04 August 2015
Sounds Great
An old adage reminds us that if it sounds too good to be true, it probably is. That conflicts with a different old adage (or perhaps it’s an idiom?) that suggests we should take things at face value. And while seemingly unrelated, I’ll toss in yet another old adage that says that ninety percent (or some similar made-up percentage) of the battle is simply showing up. Actually, there are a lot of old adages. With the number of them I’m spewing here, I’m sounding rather adagio, a punny bit of irony since that means slow, and this is a column about racing which one would hope to be fast.

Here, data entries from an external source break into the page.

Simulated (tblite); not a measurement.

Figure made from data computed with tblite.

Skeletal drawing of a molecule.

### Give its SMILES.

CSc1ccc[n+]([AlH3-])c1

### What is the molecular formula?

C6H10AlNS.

Where on Earth is he going with this?
Through a quirk of fate, I’m holding a medal that says I finished second in the USA Track & Field New England Championships men’s masters’ five-thousand meters. Wow, lil’ ol’ me, the second fastest master on the track in New England? That’s quite a title. Impressive even. Sounds great.
Ah, but remember, if it sounds too good to be true, it probably is.
So here’s the dirty little secret. Seventeen people showed up for the race. Seventeen. Nine were fast young guys who unsurprisingly finished first through ninth overall. One was a woman. Yeah, one. And she won the women’s race. Funny that. That left the other seven of us to comprise the entirety of the masters race. I didn’t quite grasp these numbers at the time, but later analysis, as they say, eked out these truths.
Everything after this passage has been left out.